I’ll not apply auto-fixes for now. I’ll look into manually updating them (via the csv method or some other way).

Nope, I still don’t like this. It’s wasted manpower; Even if I manually fix them all, the mismatches will accumulate over time and the manual fix must be done periodically, and most mismatch “errors” will be in fact legitimate edits where someone changes a name tag and forgets the other. It’s mechanical drudgery.

Wouldn’t it be easier to just treat the two tags as a single tag and have the bot auto-synchronize them? We also don’t even need a fixme for this; If a user mis-edits a tag, it’s not the synchronization’s fault. Mis-edits are normal in OSM, and name tag mis-edits should be handled like any other mis-edit, through monitoring tools and such.

I can understand the need for a fixme tag for the first edit only (because some autofixes will be grabbed from deeper history), but no need for a fixme when this is synchronized periodically. By the way, it’ll only add an additional 372 fixmes to the 30k already present.

For the record, http://overpass-turbo.eu/s/qmy is a query that finds elements in Israel that have a Hebrew “name” tag and a “name:he” tag that are different.

It has an option to output a CSV file by un-commenting the CSV output definition.

The current element count is: nodes: 62, ways: 430, relations: 11

There are also 586 in total, if we count Arabic, Hebrew, English. 372 of which are auto-fixable by swiftfast_bot.

Does everyone agree that we should always have Hebrew “name” tags duplicated at “name:he”? I asked prior to running the scripts and I think everyone agreed, but I cannot find the post anymore. (Rationale: The language of the “name” tag varies in Israel. But name:he guarantees Hebrew).

I agree that

The following cases should not be handles automatically:

  • name tags with foreign language characters
  • name tags that are different than the name:he tags

The current rules are similar, except for line 2. I think they are as follows.

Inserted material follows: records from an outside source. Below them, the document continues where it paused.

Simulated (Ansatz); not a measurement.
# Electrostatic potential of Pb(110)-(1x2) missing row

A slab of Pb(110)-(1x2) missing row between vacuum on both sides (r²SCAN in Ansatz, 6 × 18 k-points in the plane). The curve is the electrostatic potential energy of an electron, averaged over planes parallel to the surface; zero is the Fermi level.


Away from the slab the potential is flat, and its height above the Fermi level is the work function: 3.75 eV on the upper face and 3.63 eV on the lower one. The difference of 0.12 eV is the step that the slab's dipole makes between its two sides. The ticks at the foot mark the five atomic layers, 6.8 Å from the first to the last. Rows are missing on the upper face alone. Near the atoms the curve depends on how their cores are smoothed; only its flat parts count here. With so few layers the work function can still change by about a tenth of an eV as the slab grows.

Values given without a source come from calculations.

This allows copying things like “KSP מחשבים”. Do you think that’s a bad idea?

I should publish the source code soon. (I wanted to fully automate it first, but that’s not going to happen soon).

It’s not good enough because it has no notion of the English contents and would also copy “Herzl הרצל” - using a naming scheme we cleaned-up in Jerusalem a while ago.

Why is that a bad thing? It wouldn’t introduce a new error, it would just keep an already existing error unfixed. This is similar to Sanniu’s opposition to the autofixes.

I think everything would be much simpler if we treat the bot as a convenience copy-machine. It “binds” name and name:he. If the bot copies a faulty tag, it’s not the bot’s fault, and it doesn’t really make things worse. A human needed to fix that anyways.

In that scenario, there was no error in the name:he tag, and the bot created one.
On the other hand, the human work needed for a fix is doubled by a bot.
As a person who spend a significant time in manually fixing errors, I would like the bots to “do no evil”, rather than spreading it.

The bot does not introduce additional fixing effort. In the case of “Herzl הרצל”, you had to fix both “name” and “name:he” regardless of the bot’s work. There were two errors (missing name:he, wrong name), and there remained two errors.

(In fact, I argue the bot makes this slightly easier, because you don’t have to type in “name:he” in JOSM and you just edit the value)

On the other hand the bot alleviates effort by fixing many cases (like “ksp מחשבים”).

Regarding autofixes (fixing cases where name,name:he exist but mismatch, by tracing history) Yes, a minority of nodes that had 1 error would have 2. But most nodes that had 1 error would have 0. The net result is less man work.

(autofixes are not enabled but the code works)

Here are a few ideas for safe corrections that a bot can do and save manual work:

  • Remove leading spaces, trailing spaces, and multiple spaces from the “name” tag and all “name:*” tags
  • Add “outer” role on members of “type=polygon” and “type=boundary” relations

The bot supports this (and does it opportunistically), I’ll just need to fetch all of the bad names with an overpass regex to do it for all nodes.

Out of scope for this script, but that’s a good idea for a different script.

I’m all for saving manual work, and my point is that the “all characters in the name tag are either Hebrew, digits, English, space, or symbol characters, with at least 1 Hebrew character” and the “autofixes” have a net result of vast work saving for the most nodes, despite copying an error in a minority of nodes.

Not just for nodes. Ways and relations too.

http://overpass-turbo.eu/s/qCx

It supports this for all primtiives. I didn’t mean “nodes”. Sorry.

I’ve found that many fixes done mainly by Moveit team are applied only to name tag, leaving name:* unchanged - that leads to mismatch between English and Hebrew street names. Thanks for the old name:he tag these problems easily detectable on KeepRight, but if you’ll run you bot all such problems will be wallpapered…

Not connected to this, I was thinking about how to detect name:he/name:en tag mismatches. May be table can be created for streets that have same name:he, but different name:en in different cities or street parts?

That’s a good point. I’ll keep autofixes off.

I’ve been thinking of an algorithm that compares a Hebrew and an English string and decides if they’re likely the same. No table needed. It’s not tested yet: “Normalize” Hebrew and English, then compare. Normalization roughly as follows:

  • We start with a Hebrew an an English string and apply these:

  • Remove all vowels (u,a, ו, etc)

  • Lowercase everything

  • Convert all Hebrew characters to English (א > A, ב > B) and so on.

  • Normalize problematic / phonetically similar characters, (e.g. b,v,ב all become b)

  • Normalize the remaining problem characters like צ which may translate to ts or tz etc. (This requires real world testing)

Now compare the strings. If they’re not identical, mark the node as suspicious. False positives will help me refine this.